On May 20, 1881, Grace Genevieve Stone was born on a wheat farm in Kansas to Heinrich and Olive Stone. She was the youngest of four children. Grace and her older sister, Helen, were born to Heinrich and Olive. The two older children were born to Heinrich and his first wife. Heinrich had a rich classical background; he taught Greek in Berlin before coming to the United States. He channeled his love of the classics into his interactions with Grace, recited poetry to her, took her on long walks to learn the names of plants and trees, and read her mythology until she could recite it from memory. Her poetry was greatly influenced by her childhood and by her father.

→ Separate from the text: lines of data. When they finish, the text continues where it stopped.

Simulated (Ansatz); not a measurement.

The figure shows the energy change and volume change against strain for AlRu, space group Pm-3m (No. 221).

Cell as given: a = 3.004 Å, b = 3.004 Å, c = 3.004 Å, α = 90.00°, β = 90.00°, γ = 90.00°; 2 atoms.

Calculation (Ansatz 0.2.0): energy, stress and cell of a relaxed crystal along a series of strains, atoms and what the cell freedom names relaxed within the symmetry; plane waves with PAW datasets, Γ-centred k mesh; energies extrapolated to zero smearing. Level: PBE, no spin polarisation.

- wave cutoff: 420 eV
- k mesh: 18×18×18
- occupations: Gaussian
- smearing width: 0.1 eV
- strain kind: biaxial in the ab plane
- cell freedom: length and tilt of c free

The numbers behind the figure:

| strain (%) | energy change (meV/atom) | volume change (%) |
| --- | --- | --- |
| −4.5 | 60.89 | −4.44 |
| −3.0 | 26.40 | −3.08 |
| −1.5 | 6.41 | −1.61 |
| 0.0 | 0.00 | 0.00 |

Her family moved to Wisconsin when she was in high school, where she attended Oshkosh State Normal School. Coates also attended the University of Chicago, the University of Southern California and the University of Hawaii. She never finished a degree, but received her teaching certificate in 1900.
Grace moved to Stevensville, Montana, to be closer to her sister Helen, and started teaching. She later moved to Butte, where she met her future husband, Henderson Coates. The two married in 1910 and moved to Martinsdale, where her husband opened a general store with his brother. Grace taught in Martinsdale from 1914–1919 and was the Meagher County Superintendent from 1918-1921. This is where she started writing. Her first poem, "The Intruder," was published in Poetry, a Magazine of Verse.